Monday, March 12, 2007

The Illusionist

five out of ten

This is a story similar to Prestige in that it follows the life of a man trained in the art of illusions. Jessica Biel plays his love interest, a wealthy woman engaged to an arrogant but important man. The lead Edward Norton has performed in great films such as "Fight Club" but this was not his best film. It was almost as though he was exhausted and couldn't care less, in it just to pay his electric bill. Jessica Biel however I think really wanted to act well, but she just does not fit what you have in mind of a turn of the century young lady. Her face, her figure, her demeanor all exude the here and now, not the long ago, and no amount of period era clothing can disguise that.

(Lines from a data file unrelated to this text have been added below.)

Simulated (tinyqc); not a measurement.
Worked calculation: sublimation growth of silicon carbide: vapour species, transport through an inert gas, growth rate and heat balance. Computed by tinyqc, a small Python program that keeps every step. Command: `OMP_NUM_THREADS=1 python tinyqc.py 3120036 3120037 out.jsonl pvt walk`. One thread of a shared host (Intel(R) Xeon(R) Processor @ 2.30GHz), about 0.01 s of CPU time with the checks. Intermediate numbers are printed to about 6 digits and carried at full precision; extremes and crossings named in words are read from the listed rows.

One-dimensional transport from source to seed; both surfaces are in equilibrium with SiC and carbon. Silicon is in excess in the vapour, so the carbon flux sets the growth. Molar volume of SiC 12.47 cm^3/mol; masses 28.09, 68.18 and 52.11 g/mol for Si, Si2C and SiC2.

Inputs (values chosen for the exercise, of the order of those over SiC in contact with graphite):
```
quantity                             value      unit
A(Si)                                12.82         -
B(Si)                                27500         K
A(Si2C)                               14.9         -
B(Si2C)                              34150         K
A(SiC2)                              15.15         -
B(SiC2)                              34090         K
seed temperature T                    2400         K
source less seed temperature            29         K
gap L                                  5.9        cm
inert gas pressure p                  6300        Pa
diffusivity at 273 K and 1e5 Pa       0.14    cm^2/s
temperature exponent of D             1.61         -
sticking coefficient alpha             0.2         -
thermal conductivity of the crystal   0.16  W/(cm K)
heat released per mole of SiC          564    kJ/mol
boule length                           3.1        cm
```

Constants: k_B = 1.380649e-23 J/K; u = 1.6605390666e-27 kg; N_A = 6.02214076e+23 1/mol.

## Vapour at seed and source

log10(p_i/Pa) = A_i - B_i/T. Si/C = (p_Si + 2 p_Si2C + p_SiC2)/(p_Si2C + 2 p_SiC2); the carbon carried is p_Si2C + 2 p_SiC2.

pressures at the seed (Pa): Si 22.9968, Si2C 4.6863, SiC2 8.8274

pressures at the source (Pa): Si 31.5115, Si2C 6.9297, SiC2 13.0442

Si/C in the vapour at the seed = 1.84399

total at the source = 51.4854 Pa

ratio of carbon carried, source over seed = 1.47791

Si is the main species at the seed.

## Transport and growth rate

Since Prestige is so similar yet ten steps better than this flick, I can use it to explain my disdan for Illusionist. Illusionist is a short story. One topic explored to exhaustion while Prestige was an array of things. Both have riddles and mysteries you are trying to solve. Both involve love. Both involve magic. Yet one manages to offer depth and perspective while the other (Illusionist) simply tells one simple story and then is done with it because it is has done its job and hopefully a box office smash will come forth from its clever riddle. For me, not quite.

Sunday, March 04, 2007

The Prestige

seven out of ten

This is a suspense story following the lives of two magicians, once partners, now sworn enemies after a fateful day when a tragic event inspired closing the heart of one magician towards the other forever. Their animosity turns to obsession as they both move up and down the theatre circuit trying to learn one another's secrets.

I liked the movie because it kept my attention and it was like a riddle that you were trying to solve. The magic tricks (save one which will be obvious) are all real ones that have been developed and done. I watched it twice because the second go around makes you understand it better.

Its good, not amazing or fabulous, but worth a rental.